Ted Gayer of the centrist Brookings Institute issued what one CNN blogger described as a “smackdown” of the credit. Simon Johnson, the former chief economist of the International Monetary Fund, and James Kwak, who writes a Washington Post column with Johnson, have called the credit “throwing good money after bad.” And conservatives—Kevin Hassett, the director of economic policy studies at the conservative American Enterprise Institute, and Ronald Utt, a senior research fellow at the Heritage Foundation, have penned pieces slamming the home-buyer credit. Even the Obama-aligned Center for American Progress got in the act; Andrew Jakabovics, the think tank’s associate director for housing and economics, criticized the credit’s extension on National Public Radio.

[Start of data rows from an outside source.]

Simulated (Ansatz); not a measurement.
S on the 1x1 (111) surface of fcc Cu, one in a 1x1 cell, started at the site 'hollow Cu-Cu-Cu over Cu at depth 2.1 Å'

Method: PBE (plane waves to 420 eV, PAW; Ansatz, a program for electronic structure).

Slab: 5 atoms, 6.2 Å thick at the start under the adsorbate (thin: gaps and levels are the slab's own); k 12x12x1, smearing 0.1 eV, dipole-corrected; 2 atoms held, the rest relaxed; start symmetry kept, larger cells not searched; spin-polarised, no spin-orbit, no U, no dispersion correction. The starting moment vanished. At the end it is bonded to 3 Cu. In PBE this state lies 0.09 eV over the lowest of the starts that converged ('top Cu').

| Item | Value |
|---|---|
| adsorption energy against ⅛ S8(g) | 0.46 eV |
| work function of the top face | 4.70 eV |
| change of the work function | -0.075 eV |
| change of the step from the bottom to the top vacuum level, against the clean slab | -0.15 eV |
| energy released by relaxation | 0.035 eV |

So why is a policy that diverse experts think is a bad idea so popular in Washington?

“Never underestimate the massive amount of political pull that the real estate industry and the home builders have,” Calabria says. The real estate industry gave $136 million to federal candidates during the 2008 election cycle, putting it fourth overall in terms of campaign contributions. The industry also spent nearly $750 million lobbying the federal government over the past two decades, $81 million of that in 2008 alone.

The biggest problem with the tax credit, economists say, is that it could well reinflate the housing bubble that helped cause the financial crisis. The tax credit is taking taxpayer money—likely more than $45 billion of it, according to the Brookings Institution—and redistributing it to buyers and sellers of homes. “We are prolonging the adjustment of the housing market,” Calabria says. Baker agrees: “There’s an implicit assumption that we want to prop up the housing market, and I’m not sure that’s what we want to do.” He questions why home buyers deserve the handout: “Do we think we should give someone $8,000 because they bought a pizza?” He also argues that home buyers are generally middle-class, and that the credit does next to nothing for the working poor. For $8,000, Baker notes, you could pay for health care for two children under the State Children’s Health Insurance Program: “There are lots of other things you could do with the money.”

Calabria and Baker both say that renters are getting an especially raw deal in this legislation. Calabria notes that the tax credit is the continuation of a “very large bias” in our federal policies toward home ownership. But in the wake of a foreclosure-fueled financial crisis, Washington’s continuing slant toward home owners deserves questioning. “Clearly you cannot continue with a straight face and go around saying housing is the absolute best investment for households,” he says.

In theory, the first-time home-buyer tax credit, which was first passed after Sen. Johnny Isakson (R-Ga.) added it to the Democrats’ stimulus package, is supposed to stimulate the economy by encouraging people to buy homes. But most people who have received the credit so far were going to buy homes anyway. The National Association of Realtors estimates that only one in five people who received the credit bought a home because of it. This means that the actual cost of the bill is north of $40,000 for each “stimulated” home purchase.

Why does Washington work this way? Calabria has a theory. “I spent seven years working in the Senate and I can say that there is an utter lack of basic economics,” he says. “I’m not talking about radical free-market stuff—just the 90 percent of stuff that Paul Krugman and I would agree on.”